A few Christians have been hesitant to sign the Manhattan Declaration. I have tried to consider some of their possible reasons and would like to attempt a brief response. Also, at the end of this post, you may wish to read the related links and an email I sent out four days after the release of the declaration.
Why Some Might Hesitate to Sign the Declaration
1) Some people who call themselves Christians are not pro-life and also have no problems with homosexual behavior.
2) Some people who call themselves Christians do not believe the issues of life and marriage to be seriously under attack.
3) Some people who call themselves Christians feel uncomfortable signing anything that might imply to them some kind of solidarity or agreement with others who may not be genuine Christians.
4) Some people believe that while the issues of life and marriage are important issues, that they are dwarfed in importance and urgency by other issues (e.g., poverty and human trafficking). They feel that to sign the declaration is to “major on the minors.”
5) Some pastors may be personally sympathetic to the declaration and may have even signed it. But they may be fearful of discussing the issue with their church, lest some of their parishioners be offended, withhold money, or perhaps leave the church.
1) People who call themselves Christian and who are not pro-life and also have no problems with homosexual behavior are not what I call “Bible believing” Christians. If you can explain away what the Bible says about the sanctity of life and about homosexual sin, you can probably easily explain away just about anything you don’t like in the Bible. I would simply suggest that when you cut yourself loose from the authority of the Bible, you are left with the wild variations of human opinion of what is right and wrong, and are liable to reach some really strange (not to say ungodly) conclusions!
2) Some may not believe the issues of life and marriage to be seriously under attack. Without going into detail here, I will simply call your attention to the fact that Christian ministers in other western nations have already gotten into trouble for taking Biblical stands on the issue of homosexual behavior. Many elected officials who are currently serving terms in the U.S. have strong ties with the homosexual lobby and are pressing hard for so-called anti-discrimination laws (based on sexual orientation) that would include penalties for so-called “hate speech” (which would include simply speaking what the Bible says about homosexual sin). If you think there is no serious attack, I would like to gently and lovingly suggest that you may have your head in the sand.
3) Some have declined to sign the declaration because, to them, it puts Christians in the position of calling some signatories “Christian” who are really not Christian at all.
First, the declaration says nothing about agreement on doctrines of salvation. Theoretically, if Christians decided to appeal to elected officials regarding an issue, and non-christians (even if they call themselves Christians) decided to agree with the appeal, that would be no reason for Christians to back off the appeal. When the government begins to encroach upon Christian beliefs and values, non-Christians who value freedom may choose to enter the resistance. Just as Christians would stand up for freedom were we to witness an attack upon the freedoms of non-Christian groups.
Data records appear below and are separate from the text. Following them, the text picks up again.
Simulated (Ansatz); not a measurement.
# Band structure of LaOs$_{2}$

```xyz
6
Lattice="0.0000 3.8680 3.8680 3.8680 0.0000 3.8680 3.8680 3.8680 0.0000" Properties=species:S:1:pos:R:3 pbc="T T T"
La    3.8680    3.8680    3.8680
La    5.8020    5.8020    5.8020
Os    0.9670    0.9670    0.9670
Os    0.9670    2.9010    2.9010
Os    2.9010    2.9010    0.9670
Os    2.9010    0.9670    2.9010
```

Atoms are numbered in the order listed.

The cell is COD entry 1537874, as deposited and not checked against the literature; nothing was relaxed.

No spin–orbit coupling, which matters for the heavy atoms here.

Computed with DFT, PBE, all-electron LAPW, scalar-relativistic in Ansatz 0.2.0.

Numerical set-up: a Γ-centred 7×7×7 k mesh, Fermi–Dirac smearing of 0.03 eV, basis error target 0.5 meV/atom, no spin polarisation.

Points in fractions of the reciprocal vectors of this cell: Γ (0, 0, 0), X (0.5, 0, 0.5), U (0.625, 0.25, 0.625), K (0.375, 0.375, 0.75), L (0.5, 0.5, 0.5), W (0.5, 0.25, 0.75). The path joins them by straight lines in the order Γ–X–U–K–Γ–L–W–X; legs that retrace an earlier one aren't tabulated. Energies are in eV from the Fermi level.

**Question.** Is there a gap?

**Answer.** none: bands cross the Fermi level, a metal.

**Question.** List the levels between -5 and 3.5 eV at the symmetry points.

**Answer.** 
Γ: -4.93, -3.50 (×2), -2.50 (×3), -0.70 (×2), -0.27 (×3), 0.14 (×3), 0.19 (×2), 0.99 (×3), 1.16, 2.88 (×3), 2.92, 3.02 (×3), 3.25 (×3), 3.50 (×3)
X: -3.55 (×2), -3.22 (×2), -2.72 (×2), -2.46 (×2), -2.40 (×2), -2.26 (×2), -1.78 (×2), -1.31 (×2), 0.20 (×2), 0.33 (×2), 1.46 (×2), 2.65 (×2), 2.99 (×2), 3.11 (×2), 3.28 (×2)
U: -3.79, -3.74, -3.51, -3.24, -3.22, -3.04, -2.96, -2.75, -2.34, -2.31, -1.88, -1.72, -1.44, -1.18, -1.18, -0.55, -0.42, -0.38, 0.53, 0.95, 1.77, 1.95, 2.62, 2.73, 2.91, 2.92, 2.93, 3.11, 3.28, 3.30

Second, just because one calls himself evangelical does not guarantee that he is a Christian. Many members of evangelical churches, including evangelical leaders, have realized their lostness and trusted Jesus. Thus, many evangelical signatories may not really be Christian.
Third, while it may seem anomalous, individuals may belong to cultic or non-christian groups and still be genuine (although perhaps confused) Christians. Just as individual Baptists may not believe all that is delineated in the Baptist Faith and Message, individual members of non-christian groups may personally understand who Jesus is and have genuine faith in Him, regardless of the official teaching of their organization about salvation.
Martin Luther had issues with the Book of James, because it seemed to him to teach salvation by works. He was wrong. Similarly, we may incorrectly assume that others are placing their faith in their works, when in fact they are indeed trusting Jesus.
4) The Manhattan declaration is not a matter of merely ranking issues according to importance. It is true, that if you just want to count verses, the importance of taking care of the poor far outranks the issue of homosexual sin. There is no attempt here to somehow imply that these sins are the worst sins.
But perhaps you may also remember this famous and very relevant Martin Luther quote:
“If I profess with the loudest voice and clearest exposition every portion of the truth of God except precisely that little point which the world and the devil are at that moment attacking, I am not confessing Christ, however boldly I may be professing him. Where the battle rages, there the loyalty of the soldier is proved, and to be steady on all the battlefield besides is mere flight and disgrace if he flinches at that point.” (Martin Luther)
It happens that at the current time, no one is trying to stop the church from helping the poor or from working to protect the environment or from protecting women from abuse. And many churches and Christians are doing very significant work in these areas.
But the truth is that Christians can and must be willing to be involved in many important issues all at the same time. It’s not a matter of “either/or.” It’s a matter of “both/and.”
And there really are forces that are attacking the church on the issues of Christian liberty in the areas referred to in the Manhattan Declaration. Christians need to recognize these attacks and stand together against these attacks.
5) If you are a pastor who is afraid to stand because of criticism, pray for courage. And stand anyway!
Stay in the Battle!
The following is an email message I sent out on November 24, four days after the release of the Manhattan Declaration:
In case you haven’t yet become of aware of the Manhattan Declaration, I would like to encourage you to read it and sign it.
Several Christian leaders including Dr. Al Mohler, Dr. Russell Moore, Dr. Danny Akin, Dr. Richard Land, Dr. Ravi Zacharias, Dr. James Dobson, Kay Arthur, Randy Alcorn, Chuck Colson (who was involved in the drafting of the document with Dr. Robert George and Dr. Timothy George), Dr. Jack Graham, Josh McDowell, Tony Perkins, Joni Eareckson Tada, Dr. Michael Youssef, Dr. J.I. Packer, Dr. Wayne Grudem, Dr. Jimmy Draper, and many other prominent Christian leaders have already signed the declaration.
You can read the entirety of the declaration and see a list of the signatories here: http://manhattandeclaration.org/
Basically I believe it to be an extremely eloquent, and possibly historically significant, declaration of a commitment that all Christians should have in the face of the looming threat of increasing pressure for us to back away from certain critical Biblical principles involving the sanctity of life, marriage, and religious liberty.
I think you will appreciate the final paragraph of the declaration:
Because we honor justice and the common good, we will not comply with any edict that purports to compel our institutions to participate in abortions, embryo-destructive research, assisted suicide and euthanasia, or any other anti-life act; nor will we bend to any rule purporting to force us to bless immoral sexual partnerships, treat them as marriages or the equivalent, or refrain from proclaiming the truth, as we know it, about morality and immorality and marriage and the family. We will fully and ungrudgingly render to Caesar what is Caesar’s. But under no circumstances will we render to Caesar what is God’s.